The top Indian opposition figure Rahul Gandhi has said he will keep fighting for democracy after blaming his expulsion from parliament on his demands for an investigation into a key business ally of the prime minister, Narendra Modi.
Gandhi was stripped of his parliamentary seat on Friday, a day after he was convicted of defamation in Modi’s home state of Gujarat for a 2019 campaign-trail remark seen as an insult to the prime minister.
Modi’s government has been widely accused by political opponents and rights groups of using the law to target and silence critics, but Gandhi said he would not bow to intimidation.

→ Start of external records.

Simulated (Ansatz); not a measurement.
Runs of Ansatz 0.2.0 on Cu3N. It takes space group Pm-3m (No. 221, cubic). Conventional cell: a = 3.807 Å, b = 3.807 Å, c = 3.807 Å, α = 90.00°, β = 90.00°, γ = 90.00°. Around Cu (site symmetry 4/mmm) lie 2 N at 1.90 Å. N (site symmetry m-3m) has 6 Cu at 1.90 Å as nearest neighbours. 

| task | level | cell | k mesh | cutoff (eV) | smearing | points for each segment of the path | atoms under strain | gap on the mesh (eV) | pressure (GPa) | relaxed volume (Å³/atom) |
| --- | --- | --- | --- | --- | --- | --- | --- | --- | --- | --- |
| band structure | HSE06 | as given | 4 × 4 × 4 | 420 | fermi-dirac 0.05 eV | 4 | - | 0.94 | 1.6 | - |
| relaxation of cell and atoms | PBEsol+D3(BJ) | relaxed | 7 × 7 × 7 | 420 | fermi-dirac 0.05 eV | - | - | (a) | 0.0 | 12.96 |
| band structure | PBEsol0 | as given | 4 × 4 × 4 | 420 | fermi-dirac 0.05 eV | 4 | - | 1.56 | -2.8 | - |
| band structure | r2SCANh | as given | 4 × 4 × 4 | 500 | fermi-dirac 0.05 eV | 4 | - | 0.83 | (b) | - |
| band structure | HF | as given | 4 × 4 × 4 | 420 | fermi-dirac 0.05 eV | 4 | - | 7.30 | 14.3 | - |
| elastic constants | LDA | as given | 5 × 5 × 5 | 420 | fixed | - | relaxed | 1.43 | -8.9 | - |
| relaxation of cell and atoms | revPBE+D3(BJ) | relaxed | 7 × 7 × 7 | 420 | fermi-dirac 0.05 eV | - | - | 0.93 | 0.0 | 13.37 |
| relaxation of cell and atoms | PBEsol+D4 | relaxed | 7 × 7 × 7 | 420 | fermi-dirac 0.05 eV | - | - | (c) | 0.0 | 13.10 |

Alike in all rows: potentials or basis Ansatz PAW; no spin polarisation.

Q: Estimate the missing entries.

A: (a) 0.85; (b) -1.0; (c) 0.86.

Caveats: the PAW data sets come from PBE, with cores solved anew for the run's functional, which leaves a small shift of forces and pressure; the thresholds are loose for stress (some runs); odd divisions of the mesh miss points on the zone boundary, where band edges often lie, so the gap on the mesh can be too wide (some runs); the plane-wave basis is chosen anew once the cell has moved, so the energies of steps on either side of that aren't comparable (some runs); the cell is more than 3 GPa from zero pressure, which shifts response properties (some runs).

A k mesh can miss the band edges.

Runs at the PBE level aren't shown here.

“I will do whatever I have to do to defend the democratic nature of this country,” he told reporters. “They are used to everybody being scared of them,” headded, in reference to the ruling party. “I am not scared of them.”
The removal from parliament of Modi’s chief opponent comes at a time when the prime minister’s relationship with Gautam Adani, one of India’s most powerful industrialists, has been under scrutiny.
Modi has been a close associate of Adani for decades but the latter’s business empire has been the subject of renewed attention this year after a US investment firm accused it of “brazen” corporate fraud.
Gandhi’s opposition Congress party has for weeks demanded a proper investigation by parliament of the allegations.
“I have been disqualified because the prime minister … is scared of the next speech that is going to come on Adani,” Gandhi told reporters. “I will continue to ask the question – what is the prime minister’s relationship with Mr Adani?”
Congress supporters held small protests in several cities around the country on Saturday to protest against Gandhi’s removal as a lawmaker.
Gandhi is the leading face of Congress, once the dominant force of Indian politics but now a shadow of its former self. He is the scion of India’s most famous political dynasty and the son, grandson and great-grandson of former prime ministers, beginning with independence leader Jawaharlal Nehru.
But he has struggled to challenge the electoral juggernaut of Modi’s Bharatiya Janata party (BJP) and its nationalist appeals to the country’s Hindu majority.
The lower house of parliament ruled him ineligible to continue sitting as an MP on Friday, a day after his conviction in the defamation case. The prosecution stemmed from a remark made during the 2019 election campaign in which Gandhi had asked why “all thieves have Modi as [their] common surname”.
His comments were seen as a slur against the prime minister, who went on to win the election in a landslide. Members of the government also said the remark was a smear against all those sharing the Modi surname, which is associated with the lower rungs of India’s traditional caste hierarchy.
Gandhi was sentenced to two years’ imprisonment on Thursday but walked free on bail after his lawyers vowed to appeal.
A BJP spokesperson said on Thursday that the court had acted with “due judicial process” in arriving at its judgment.
Legal action has been widely deployed against opposition party figures and institutions seen as critical of the Modi government in recent years. Gandhi faces several other defamation cases in the country and a money-laundering case that has been snaking its way through India’s glacial legal system for more than a decade.
Indian tax authorities in February raided the BBC’s local offices, weeks after the broadcaster aired a documentary on Modi’s conduct during deadly sectarian riots decades ago. The Editors Guild of India said the raids were part of a wider “trend of using government agencies to intimidate or harass press organisations that are critical of government policies”.
The Congress spokesperson Abhishek Manu Singhvi told reporters on Friday the verdict represented the “emasculation of democratic institutions by the ruling party”.